The core project of the San Francisco based non-profit Censorship Research Center (CRC) — Haystack: Good Luck Finding That Needle — has recently been under much uncensored scrutiny.​

In 2009, CRC — run by Austin Heap (Executive Director) and Daniel Colascione — created the flagship proxy software that allowed Iranians to get online in a post-election climate of censored Internet. In its initial days, Heap and Haystack got much praise — and rightfully so — as it was created with positive intentions to help voiceless Iranians find their voices online. The role social media played during the election aftermath — which saw the much disputed victory of incumbent Mahmoud Ahmadinejad over Green opposition candidate Mir-Hossein Mousavi — shaped the online Green Movement. Digital cameras and smartphones soared high in the air, capturing everything from protester chants to the tragic death of Neda Agha Soltan, and it was all uploaded to the Internet for the world to see.

The media had a field day with Haystacks and Heap, who was granted the 2010 Media Guardian Innovator of the Year Award. How could we media folk not have been provoked by a 20-something year old guy and his business partner making and spreading software that directly promoted online freedom of speech, in the face of a strictly censored regime, and in today’s prominent digital era? It’s exciting stuff! It’s important stuff!

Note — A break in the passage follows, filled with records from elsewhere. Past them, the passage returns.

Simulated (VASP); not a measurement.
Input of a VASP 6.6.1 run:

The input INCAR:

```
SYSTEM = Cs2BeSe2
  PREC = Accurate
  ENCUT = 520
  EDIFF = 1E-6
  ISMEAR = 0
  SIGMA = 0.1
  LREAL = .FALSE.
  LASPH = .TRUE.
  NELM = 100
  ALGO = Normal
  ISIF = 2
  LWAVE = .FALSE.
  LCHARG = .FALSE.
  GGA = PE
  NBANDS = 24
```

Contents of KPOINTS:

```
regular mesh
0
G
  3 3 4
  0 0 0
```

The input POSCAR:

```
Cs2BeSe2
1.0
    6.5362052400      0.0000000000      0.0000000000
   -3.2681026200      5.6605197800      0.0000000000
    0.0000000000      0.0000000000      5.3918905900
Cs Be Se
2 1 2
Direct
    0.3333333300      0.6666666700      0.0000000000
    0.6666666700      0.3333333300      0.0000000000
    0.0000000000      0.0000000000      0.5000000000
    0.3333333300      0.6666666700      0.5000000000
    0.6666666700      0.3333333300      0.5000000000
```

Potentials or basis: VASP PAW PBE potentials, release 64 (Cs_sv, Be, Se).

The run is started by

On 14 April 2010, in light of “the Obama administration recognizing the importance of Internet access to democratic movements around the world,” the software — though unavailable for public download — was granted a U.S. license for export to Iran.

But how long lasting would this exciting and important development be?

First, the Twitter Revolution — coined by protesters organizing themselves on the streets via Tweets — was criticized and renamed the Twitter Devolution. Now, Haystack’s needle has been found.

By mid-September 2010, Heap told the BBC: “all functional copies of the software had now been withdrawn.” Today the official Haystack website says: “We have halted ongoing testing of Haystack in Iran pending a security review. If you have a copy of the test program, please refrain from using it.”

After examining a copy of Haystack, skeptic and tech blogger Evgeny Morozov and Tor’s chief advocate Jacob Appelbaum, have not been shy in debunking the software as unsafe. Posted via Twitter on 13 September 2010, according to security professional Appelbaum: “Haystack is the worst piece of software I have ever had the displeasure of ripping apart.” As a rebuttal to criticisms given by Morozoy, Heap voiced opinion in his blog post “Brain Dead Journalism.”

In his resignation email, Haystack developer Colascione admitted to both the immaturity of the software and his mistakes: “there was plenty of error on my part too, of course. I should never have allowed that damned “test” program to be distributed at all…” On his blog, Heap — saying he would step down from his CRC leadership position — also owned up to his wrongdoings: “…and there was a constant, draining race to meet expectations — expectations that, in retrospect, I created, sometimes without meaning to” But, Heap is keeping strong, refusing to give up his fight for the 30% of the world that suffers under strict censorship.

Heap told interviewer Brooke Gladstone, in an interview with On The Media in May 2010: “It’s always going to be a cat-and-mouse game…” Thus, in challenging the game, here’s some questions Appelbaum suggest the media should have asked before Haystack became a celebrity: “Do you have an open design that has been peer reviewed? Do you have a diverse set of users? Do you have a decentralized architecture or a centralized one that allows you to monitor everyone and everything that uses your tool? Does it make promises, like magically encrypting the Internet or making everything perfectly secure? Is it easy to update? Do you do security through obscurity? Do you say, oh, we can’t give you a copy of this because, well, that would be telling?”

Viva Iranians. Viva Free Speech. Viva Open-Networks. But first and foremost, in the name of technology and peaceful social change, Viva Online Safety For All!!!